Arline LaMear was sworn in on Monday night as the mayor of Astoria, christening a new era of leadership at City Hall.
The 75-year-old former librarian at the Columbia River Maritime Museum took the oath of office from former Mayor Willis Van Dusen before an overflow crowd. Van Dusen, a Pepsi distributor who guided the city for 24 years and was the longest-serving mayor, hugged LaMear when the transition was complete.
“I would just like to say `thank you’ to the citizens of Astoria,” the new mayor said. “This is such a wonderful community, and I am both honored and humbled to be the mayor. And I hope I will do the job that all of you expect of me.

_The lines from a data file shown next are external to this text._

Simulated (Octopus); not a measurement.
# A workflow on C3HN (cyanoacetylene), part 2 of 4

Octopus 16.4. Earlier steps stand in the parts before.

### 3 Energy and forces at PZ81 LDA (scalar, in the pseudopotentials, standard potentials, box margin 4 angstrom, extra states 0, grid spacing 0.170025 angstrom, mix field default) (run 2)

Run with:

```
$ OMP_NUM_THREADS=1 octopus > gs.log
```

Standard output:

“I also hope that those of you who did not support my candidacy will work with me. I’m certainly willing to do that. And I hope that we can all work cooperatively because we all want the best for this community.”
In November, LaMear defeated Larry Taylor, a manager at Intel and a nonprofit leader. She has served on the City Council since 2008, and has made the renovation of the Astoria Public Library her priority.
LaMear recognized Van Dusen for his service to the city, both as mayor and for his previous six years on the council, and said he had mentored her and others.
“It is a little daunting after someone has been in the office for 24 years, but I’m excited about it. I’m excited about our new council, and look forward to all kinds of progress in the city,” she said afterward.
Zetty Nemlowill, the marketing director at Astoria Co-op Grocery, and Cindy Price, a writer and community volunteer, were sworn in Monday night by LaMear as new city councilors after winning elections in November.
For the first time in city history, a majority on the City Council are women. State Sen. Betsy Johnson, D-Scappoose, sent the trio flowers to mark the occasion and the bouquets were on display on the council dais.
“I think Astoria is an old city. But I think that it’s just one way that we can prove that we are capable of evolving and really excelling into the future,” Nemlowill said of the distinction.
While the political and ideological direction of the new council will reveal itself over time, the first hiccup happened Monday night. Nemlowill nominated Councilor Russ Warr as council president, who presides when the mayor is absent. But her motion did not receive a second and died. Price then nominated Councilor Drew Herzig, but her motion also died for lack of a second.
Zemlowill nominated Warr again, and, this time, LaMear seconded the motion. The council voted unanimously to select Warr as president. Warr had been excused from the meeting and was not in attendance.
On a night that consisted mostly of ceremony — LaMear also administered the oath of office to Brad Johnston, the police chief and assistant city manager — the council took care of several items.
The City Council authorized bids for the renovation of the Astoria Senior Center. The city had received a $1.5 million community development block grant and the senior center’s patrons pledged another $95,000 for the work, but the council decided last June to delay bidding, hoping to attract lower bids during the slower construction months during the winter.
City Manager Brett Estes told the council that bids would likely be due in late February and that a construction contract could come back before the council in March. Construction could start in March and the renovation could be completed by August.
The council also agreed to award a $9,230 contract to Weatherguard Inc. for a new roof on Shively Hall, the event facility overseen by the parks and recreation department. The existing roof is leaking and causing damage to the hall.
And the council adopted a resolution establishing a library renovation fund for improvements to the library. The council accepted a $7,400 donation from the estate of Ruth Jensen, the late teacher and librarian, to furnish the children’s room in a renovated library and to act as possible seed money for other private contributions.
Herzig sought assurances from Estes that the new library renovation fund would not commit the city to renovating the library at a specific location. Some have questioned, for example, whether the library should be expanded into the decaying Waldorf Hotel.
“So the word `renovation’ does not commit us to any plan or any location?” Herzig asked.
Estes explained that it was purely a term given to the fund for the collection of donations.